It’s a world away from Alan Pardew’s famous eight year contract at Newcastle. Canny Pards was still being paid by former owner Mike Ashley three and a half years after getting sacked.

But the latest trend for recruiting roving guns for hire to take charge of some of our biggest teams on ridiculously short term deals is a landmark moment.

Long gone is the tradition that the manager is the highest paid person at the club. 

That went out of the window years ago as the Sky TV money started rolling in - straight into the pockets of the players who now call the shots.

No, now we have reached a point where the head coach, caretaker boss, interim manager, call him what you will, is a freelancer brought in to fight fires on the field and dig the owners out of big trouble.

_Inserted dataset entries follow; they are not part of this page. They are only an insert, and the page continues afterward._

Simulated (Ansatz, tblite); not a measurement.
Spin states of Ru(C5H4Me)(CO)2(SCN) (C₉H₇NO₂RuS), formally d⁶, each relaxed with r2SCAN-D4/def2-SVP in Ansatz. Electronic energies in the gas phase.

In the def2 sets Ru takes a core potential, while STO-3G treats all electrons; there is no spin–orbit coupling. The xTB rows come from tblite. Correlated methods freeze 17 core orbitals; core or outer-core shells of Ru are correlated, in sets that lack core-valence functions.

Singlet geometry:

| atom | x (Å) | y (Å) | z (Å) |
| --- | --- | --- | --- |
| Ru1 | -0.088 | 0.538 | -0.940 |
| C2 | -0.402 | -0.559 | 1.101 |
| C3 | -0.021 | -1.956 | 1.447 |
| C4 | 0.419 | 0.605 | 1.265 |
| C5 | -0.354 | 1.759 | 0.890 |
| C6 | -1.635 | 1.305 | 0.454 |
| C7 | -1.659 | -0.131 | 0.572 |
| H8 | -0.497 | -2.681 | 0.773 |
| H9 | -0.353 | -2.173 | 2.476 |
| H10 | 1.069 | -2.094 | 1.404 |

Whoever envisaged some of our biggest names in football being treated like Uber drivers, Deliveroo riders or seasonal workers at a seaside funfair?

Sign up for a few weeks’ work and if you don’t impress the boss you’re out on your ear at the end of it with no payoff.

 It’s the sort of policy that will make the likes of Tory toff Jacob Rees-Mogg proud. The free market in its purest form stretching its tentacles into an industry where too much money has been doing serious damage for too long.

Of course, the dirty half dozen currently on temporary deals in the Premier League are being handsomely rewarded. And it no doubt suits 75-year-old Hodgson to supplement his pension with a few bob out of Crystal Palace chairman Steve Parish’s pocket.

Hodgson was brought in on a short-term basis to help try and turn Crystal Palace's fortunes around
Hodgson was brought in on a short-term basis to help try and turn Crystal Palace's fortunes around

But with more than a quarter of the 20 elite Premier League clubs now employing casual labour to get results at the business end of the season, what does it mean for the title of manager in a wider sense?

None of the six teams who have turned to caretaker bosses are having a good time of it. 

Southampton are rock bottom of the table, Palace were in freefall before Hodgson rocked up, Chelsea is a mess, Leicester have sunk into the bottom three, Leeds are firmly in the relegation dogfight and Tottenham were thrown into an all-out civil war by the incendiary remarks of sacked boss Antonio Conte.

But where once it was believed that in such perilous circumstances it was time for a steady hand from the board of directors, it is now thought that outright panic is the way forward.

All that money sloshing around in football is too important to risk with even the merest thought of relegation or not making the top four and money-spinning Champions League football.

Plus, getting a bloke in to fix the problem on a three month deal saves a fortune in payouts like the estimated £26 million Chelsea alone have stumped paying off Thomas Tuchel and Graham Potter within the last seven months. 

The position of Team Manager was once regarded as the highest form of authority at any club. Certainly, Bill Shankly, Brian Clough, Alex Ferguson and Arsene Wenger would not have had it any other way. 

But in some quarters the gravity and status associated with the man who puts his reputation and mental health on the line when writing 11 names on a team sheet each week is being gradually eroded.

Being a football manager is often referred to as the ‘hot seat’ - that used to be down to the pressure being exerted on the person in it to get things right. 

Now it is frictional heat caused by so many different arses moving in and out of it on a weekly basis.

All six current caretaker bosses will have their positions reviewed on June 30 when all contracts in football expire.

If you live in south west London or Surrey it might be worth summoning an Uber on July 1 because you never know, Frank Lampard might be your driver.